Does the very sight of numbers make you sweat? Does the thought of doing maths send a cold shiver down your spine? Does sitting for a maths exam reduce you into a blubbering mess? Well, congratulations. You probably have Maths Anxiety.
What is Maths Anxiety?
Maths Anxiety is a debilitating fear of doing maths. In some cases, the very act of opening a math textbook can cause stress and high anxiety. This fear can manifest in anybody- from young kids in kindergarten to adults with a Masters degree in Mathematics! So, if you Maths Anxiety, you are not alone.
Some people believe that Maths Anxiety is not real; that it’s just a child avoiding doing homework or studying. And it’s more than just a dislike for the subject. It is a very real phobia manifesting in people of all ages all over the world, with a lot of in-depth research done on the condition. In fact, some researchers believe that some amount of Maths Anxiety is present in all of us.
What Causes Maths Anxiety?
Mathematics sums usually involve arriving at one particular correct answer. The fear of not arriving at that correct solution can cause great tension in students. Particularly in the Indian education system, where Maths is considered to be an all important subject, the fear of potentially not being good at Maths can lead to fear of failure and fear of public humiliation. Saying ‘I’m not good at Maths’ is likely to elicit more horrified gasps than saying ‘I’m not good in Social Studies.’ However would the child get into IIT with Maths Anxiety!?
The reason behind this fear probably has a lot to do with the teacher’s teaching methods in class. A teacher who ridicules students for not being able to do a sum is more likely to have students with Maths Anxiety than one who is more gentle and practical in his teaching.
Maths Anxiety, like any other phobia, can be caused by a bad experience with Maths during childhood. For instance, a very frightening tuition teacher punishing you for doing badly in a Maths test, or a Fail grade in your Maths paper can lead to anxiety as well.
Maths and Girls
A widely popular belief is that girls will simply be no good at Maths. Almost anybody you ask would say that Maths is a ‘boy subject.’ It’s one of those wonderful stereotypes passed down the ages, and is quoted by parents and even teachers in class- including female Maths teachers! Thank you, ancestors.
This conditions girls to believe that they really would not do well in Maths- no matter how hard they study. This obviously leads to a higher fear of doing Maths in girls. After all, how can one ace a subject if pretty much everyone says you wouldn’t be good at it?
However, research has proven that girls are no better or worse at Maths than boys. It is just a social construct designed to keep girls away from supposedly ‘hard’ subjects and pushing them towards ‘softer’ subjects like languages.

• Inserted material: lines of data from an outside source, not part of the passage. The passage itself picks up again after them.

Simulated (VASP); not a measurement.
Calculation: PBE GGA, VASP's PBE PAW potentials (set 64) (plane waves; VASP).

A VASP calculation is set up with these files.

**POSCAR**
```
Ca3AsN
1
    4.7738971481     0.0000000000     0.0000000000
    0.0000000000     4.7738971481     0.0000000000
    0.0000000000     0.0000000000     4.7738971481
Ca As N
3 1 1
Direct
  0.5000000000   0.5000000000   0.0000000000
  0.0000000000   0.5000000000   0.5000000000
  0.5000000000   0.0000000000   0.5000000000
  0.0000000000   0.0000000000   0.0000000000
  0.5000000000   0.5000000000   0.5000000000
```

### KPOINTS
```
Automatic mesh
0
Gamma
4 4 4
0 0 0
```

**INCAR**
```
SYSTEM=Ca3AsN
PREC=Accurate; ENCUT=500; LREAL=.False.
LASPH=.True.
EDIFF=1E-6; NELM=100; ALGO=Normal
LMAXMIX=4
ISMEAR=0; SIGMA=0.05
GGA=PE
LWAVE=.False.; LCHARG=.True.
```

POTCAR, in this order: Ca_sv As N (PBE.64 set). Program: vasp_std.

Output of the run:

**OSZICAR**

Getting Over Maths Anxiety
As mentioned before, a certain amount of Maths Anxiety exists in us all. Even in Maths teachers. The degree of this fear varies. Some might balk at even the simplest of additions, and some might fear doing Maths sums in front of other people.
These people tend to ‘avoid’ Maths as much as possible- including not studying it for exams. This leads to low grades in the exam, which in turn fuels the anxiety even more. It’s a vicious cycle, really.
So how does one get over Maths Anxiety? The first thing to do is acknowledging that one has Maths Anxiety. This may seem like an obvious thing to do, but you’ll b surprised how many people live in denial of their fears and frustrations.
The second thing to do is pinpoint exactly what caused your Maths Anxiety. Is it a bad Maths experience from your childhood? Is it fear of exams? Or is it solving a problem in class amongst your peers? Or is it your lack of concentration in class that’s giving you the Maths heebie-jeebies? Identify it, write it down and think of ways to get over it. Look up coping strategies online. Ask your teacher to explain concepts again, slowly, if you didn’t get it the first time. Look for online video tutorials, if that’s a no-go.
And lastly, take a deep breathe and relax. It’s just Maths. It’s not the end of the world to get a sum wrong. Practice as much and as well as you can in your own time at home. Try not to rush through your homework. Do it slowly, take your time with it, understand the questions and apply the relevant concepts.
It might take time to get over your anxiety. But, stick with whatever coping strategy you come up with, and you just might get that 98/100 in your next Maths exam!